All the best data analytics technology in the world isn't helpful if bankers don't know how to use it.
Analytics tools that mine through data have become essential as banks look to give customers personalized, relevant communications and offers. But simply buying technology solutions isn't enough; banks need to have the right people and processes in place and know what they want the data to do for them, some experts say.
"Banks of all sizes will need to use predictive analytics going forward," said Paul Schaus, president and chief executive of the consulting firm CCG Catalyst. "But there's so much data they have access to, though, so they first need to define what data they are looking for and why. Without a clear data strategy, you can get overwhelmed by the sheer amount of it. It's like trying to take a sip of water from a fire hose."
What's clear is that banks are investing in analytics to enhance customer experience. According to a recent Capgemini report, while banks have traditionally invested in analytics solely for regulatory reporting, nearly a quarter of analytics initiatives were earmarked for customer experience initiatives in 2015. Additionally, chief information officers said data analytics trailed only security in where they expected to see increased spending this year, according to a 2015 report by SourceMedia Research.
This means banks need to have a definite plan for what they want the data to do for them, such as trying to assist growth in a particular market or sell more of a particular financial product. Further, Schaus said, banks will need to employ more data scientists to help them use data more effectively.
Most large banks are already doing this, but it is something smaller banks will need to do, too. For banks that don't have the budget for full-time data scientists, employing consultants or short-term analysts on a per-project basis will be necessary, Schaus said.
The good news is that finding data scientists is becoming easier. Data science is an increasing focus of colleges and university course offerings, said Ambreesh Khanna, group vice president and general manager of Oracle Financial Services' Analytical Applications group.

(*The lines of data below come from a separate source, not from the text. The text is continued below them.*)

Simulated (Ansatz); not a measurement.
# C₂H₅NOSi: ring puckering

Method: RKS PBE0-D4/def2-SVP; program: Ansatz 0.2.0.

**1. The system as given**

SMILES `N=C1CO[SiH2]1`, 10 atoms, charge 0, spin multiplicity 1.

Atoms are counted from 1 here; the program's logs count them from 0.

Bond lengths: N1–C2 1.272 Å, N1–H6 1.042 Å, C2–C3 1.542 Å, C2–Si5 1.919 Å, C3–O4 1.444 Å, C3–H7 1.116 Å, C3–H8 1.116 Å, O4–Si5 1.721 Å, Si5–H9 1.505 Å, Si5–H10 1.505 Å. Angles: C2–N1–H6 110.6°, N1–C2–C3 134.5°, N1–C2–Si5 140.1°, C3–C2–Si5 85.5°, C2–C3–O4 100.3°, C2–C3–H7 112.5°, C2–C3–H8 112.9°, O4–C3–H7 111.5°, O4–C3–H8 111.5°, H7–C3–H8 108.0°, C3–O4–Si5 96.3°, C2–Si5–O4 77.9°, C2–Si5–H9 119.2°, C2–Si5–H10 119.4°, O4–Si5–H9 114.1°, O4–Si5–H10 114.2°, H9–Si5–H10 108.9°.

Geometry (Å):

"All universities are offering courses in data science now," he said. "Lots of people are showing up in the market with data science degrees, which means the price of hiring a data scientist is dropping. It was very expensive five or six years ago; not so much now."
Like Schaus, Khanna said banks must have a strategy around data, in particular to deepen the relationships with existing customers.
"In mature markets like the U.S., [financial] products are largely commoditized and there aren't many unbanked," Khanna said. "So the focus on banks needs to be more and more on retention. That means appropriately identifying customers that are profitable and who might become profitable based on the data."
The banks that are successful in the future will be those that are able to create lifelong customer relationships that are advisory based, said Emmett Cox, senior vice president of customer intelligence at BBVA Compass.
"There's a huge, tremendous push from consumers to have relationship with their banks today," he said. "They want their banks to help them with the future and for different life stages plan."
Cox comes to banking from the retail industry. He was previously a senior group manager of consumer insights and analytics at Walmart. Cox said banks have an advantage over retailers because consumers have a "deeper relationship" with their banks than any individual retailer.
At Compass, which largely uses analytics tools from SAS, Cox said the bank triess to use data to offer helpful advisory services to customers rather than simply sending out product offers.
"Consumers are constantly hit with a barrage of marketing messages all day," he said. "What we try and strive for is different: to offer help based on their life and financial situations. So things like asking if they are thinking of planning for retirement, or if they are prepared for certain household changes."
Ultimately, data analytics tools combined with in-house expertise will enable banks to offer a much more personalized relationship with customers, Cox said.
"It's not just about a technology, but understanding the information behind the technology and analyzing it," he said. "Today, consumers are fairly specific in what they want, so we're not simply trying to find a single 'aha' moment, but helping them throughout the relationship."